Triple-decker blogging: Father Godfrey (II and III)
As it moseyed along, Father Godfrey shifted from straight-up nostalgia into something more along the lines of Disraeli's Young England trilogy (albeit without anyone truly impoverished...) or Carlyle's Past and Present. One half of the plot turned into an account of how a modern Captain of Industry might develop; the other tracked the simultaneous implosions of both the old aristocracy and the medievalisms of both Roman and Anglo-Catholicism. The Foxleys turn out to be a historical dead end, whose patriarch "had spent his existence in vain desires to re-animate the dead, instead of endeavouring to inspire the living with the old goodness and the old beauty which he so reverenced and lamented; but which, let us eagerly hope, belong exclusively neither to the past nor the present" (II.165-66); this quasi-zombie family has unfitted itself for modernity because the husband's conservatism is solely about trying to stop time, rather than engage in ongoing negotiations between past and present. Colonel Foxley's love for the past is, in that sense, rather selfish. Leigh Wynford's backfired romance with their daughter, Elfrida, turns out to be a blessing: it frees him up for Helen Godfrey, a woman who embraces work. Leigh himself, who falls apart in spectacular and devastating ways after being jilted, redeems himself (prodigal son-like) by working for Helen's employers, the Higginsons. (As Helen later points out to him, his refusal to contact his parents is itself selfish, even though the outcome is good.) After this experience, the future Captain of Industry looks out at the world and sees "'class rising up against class, even sex against sex, till the whole fabric of social existence seems about to be dissolved into a mere aggregate of hostile atoms, which have lost their cohesive power—the house divided against itself—which cannot stand!'" (III.259). By uniting trade and gentility, Leigh seeks to combine the conservative and modernizing impulses separately incarnated in the Foxley/Wynford and Higginson families, and thus transform England through the power of his personal example.

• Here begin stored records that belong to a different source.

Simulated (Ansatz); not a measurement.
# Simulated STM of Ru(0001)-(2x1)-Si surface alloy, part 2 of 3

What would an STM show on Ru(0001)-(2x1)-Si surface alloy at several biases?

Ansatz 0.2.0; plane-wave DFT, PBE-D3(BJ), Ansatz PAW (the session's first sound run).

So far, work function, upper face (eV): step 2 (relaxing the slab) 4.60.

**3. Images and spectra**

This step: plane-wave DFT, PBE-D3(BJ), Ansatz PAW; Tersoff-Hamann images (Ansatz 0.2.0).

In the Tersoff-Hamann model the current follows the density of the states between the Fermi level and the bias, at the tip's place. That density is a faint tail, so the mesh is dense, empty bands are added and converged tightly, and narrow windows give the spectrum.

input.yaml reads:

To rejuvenate modern England, though, the novel runs roughshod over Elfrida (quite literally, as you'll see in a moment). Elfrida, the last of the Foxleys, is "weak and unhappy" (II.111), a beautiful yet relentlessly selfish woman who proves useless to her bereaved mother. Her selfishness manifests itself not in outward hostility, but in an intense care for her own emotional comfort; she hurts others accidentally, not intentionally, in part because she is also rather unintelligent. And she proves infinitely attractive to men--first the Anglo-Catholic priest, then Leigh Wynford, and finally (and worst of all) Father Godfrey himself. But to be attracted to Elfrida is to be selfish, for Elfrida has no character of her own--she yearns to be molded and protected by a strong man, who in turn will find in Elfrida a woman who appears suited to his every taste. In this novel, weakness corrupts, and Elfrida corrupts absolutely. To fully preserve post-industrial England, men must abandon Elfridas and turn to Helens. Leigh Wynford suffers an emotional breakdown, but the duel between Mr. Summerwood and Father Godfrey turns into something even worse. The novel invokes the clerical romance trope, in which heterosexual desire "proves" the impossibility of celibacy: Father Godfrey falls in love with Elfrida and, in the middle of a symbolic storm, gives voice to his passion (III.126-29). (Elfrida once saw a friend killed by a lightning strike, and the novel links storms to her shifts from religious conviction to religious conviction, man to man, and so forth.) This moment heralds the death knell of Godfrey's religious convictions, but his marriage proposal dooms the woman whose reputation it is intended to save. For the disappointed and jealous Mr. Summerwood, acting out a classic anti-Catholic narrative, insists that Elfrida has been damned by some infernal trick on Godfrey's part, and that she is "betrayed to eternal perdition" (III.238). (It's worth noting that Mr. Summerwood's twisted manifestations of his own sexuality turn out to be much more perverse than Father Godfrey's--Anglo-Catholics actually have it much worse in this novel than Roman Catholics, although the narrator approves of neither one.) Terrified, Elfrida runs away...and dies a thoroughly Carkeresque death under an onrushing train. Modernity, in other words, flattens her. Her tombstone, which closes the novel, also marks the death of an old mode of Englishness--and an old mode of English womanhood.